Researchers improve ability to predict wildfire smoke impacts
A team of U.S. National Science Foundation-supported researchers discovered that incorporating a better representation of carbon-based chemicals found in smoke into advanced models enables more accurate predictions of air pollutants to help improve air quality.
The new study identified a set of volatile organic compounds (VOCs) in chemical transport models that improve the prediction of hydroxyl radicals, ozone and reactive nitrates, all of which can affect air pollution.
The work advances the understanding that these models, traditionally used to study urban or remote environments, can now better predict wildfire-driven air pollution.
Wildfires have consumed more land over the past 30 years, releasing increasing amounts of smoke into the atmosphere. In 2022, almost 69,000 wildfires burned 7.6 million acres across the U.S. The influx of smoke carries respiratory and other health risks to humans and impacts natural environments.
Flying into the fire
The team studied information collected during an NSF-supported field campaign called the Western Wildfire Experiment for Cloud Chemistry, Aerosol Absorption and Nitrogen (WE-CAN). During the campaign, researchers flew over more than 20 wildfires during the summer of 2018.
In addition to WE-CAN, the team also studied data collected by the Fire Influence on Regional to Global Environments and Air Quality, also known as FIREX-AQ, field campaign, jointly supported by the National Oceanic and Atmospheric Administration and NASA. The wildfires burned western U.S. forests that included ponderosa pine, Douglas fir, lodgepole pine and other species.

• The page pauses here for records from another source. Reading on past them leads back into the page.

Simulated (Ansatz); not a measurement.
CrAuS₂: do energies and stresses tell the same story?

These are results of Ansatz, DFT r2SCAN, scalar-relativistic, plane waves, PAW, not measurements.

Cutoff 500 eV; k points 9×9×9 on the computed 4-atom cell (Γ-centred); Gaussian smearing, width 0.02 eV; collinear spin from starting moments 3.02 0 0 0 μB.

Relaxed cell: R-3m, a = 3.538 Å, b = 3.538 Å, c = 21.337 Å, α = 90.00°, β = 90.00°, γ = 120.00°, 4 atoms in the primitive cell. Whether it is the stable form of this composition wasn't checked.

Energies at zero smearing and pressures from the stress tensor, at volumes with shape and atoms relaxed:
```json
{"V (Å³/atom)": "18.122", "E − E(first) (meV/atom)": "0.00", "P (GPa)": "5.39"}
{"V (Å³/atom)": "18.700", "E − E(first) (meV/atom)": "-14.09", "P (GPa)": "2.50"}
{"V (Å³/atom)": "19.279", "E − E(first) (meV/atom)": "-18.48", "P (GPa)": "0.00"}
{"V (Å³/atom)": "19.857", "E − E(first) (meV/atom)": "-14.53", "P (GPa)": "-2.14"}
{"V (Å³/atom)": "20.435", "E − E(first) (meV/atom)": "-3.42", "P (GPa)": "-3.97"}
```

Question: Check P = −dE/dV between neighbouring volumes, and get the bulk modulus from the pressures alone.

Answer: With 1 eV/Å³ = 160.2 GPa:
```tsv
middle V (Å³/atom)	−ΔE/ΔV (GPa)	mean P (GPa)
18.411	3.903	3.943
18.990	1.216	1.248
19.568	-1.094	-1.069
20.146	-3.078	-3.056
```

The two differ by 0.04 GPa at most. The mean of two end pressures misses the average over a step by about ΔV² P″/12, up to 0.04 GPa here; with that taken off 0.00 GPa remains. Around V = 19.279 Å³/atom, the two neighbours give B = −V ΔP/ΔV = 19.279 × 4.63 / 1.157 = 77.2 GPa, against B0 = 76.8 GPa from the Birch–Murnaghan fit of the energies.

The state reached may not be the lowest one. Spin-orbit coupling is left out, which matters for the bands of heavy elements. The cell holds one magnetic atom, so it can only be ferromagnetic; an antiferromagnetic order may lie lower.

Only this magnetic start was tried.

Discovering how fire evolves
Researchers analyzed data collected within the first five hours of plume formation. Ozone is produced rapidly in the first few hours of smoke growth, affecting reactive nitrogen levels and further influencing how ozone forms downwind.
The team designed an analysis to identify how ozone and VOCs, among other chemicals, form and evolve in wildfire smoke plumes. It then tested what's currently known in air quality models, finding that the chemical age better explains what's happening than the physical age.
Chemical ages largely depend on chemical reactions driven primarily by hydroxyl radicals (OH), while physical ages progress over time. Freshly emitted smoke can sustain unusually high OH levels, which accelerate VOC oxidation and effectively "age" the plume faster than expected based on physical age. As a result, two plumes of the same physical age can be at very different stages of chemical transformation.
With a clearer understanding of how wildfire smoke chemically evolves as it interacts with the atmosphere, the team is now working to scale these findings from individual plumes to regional or global levels.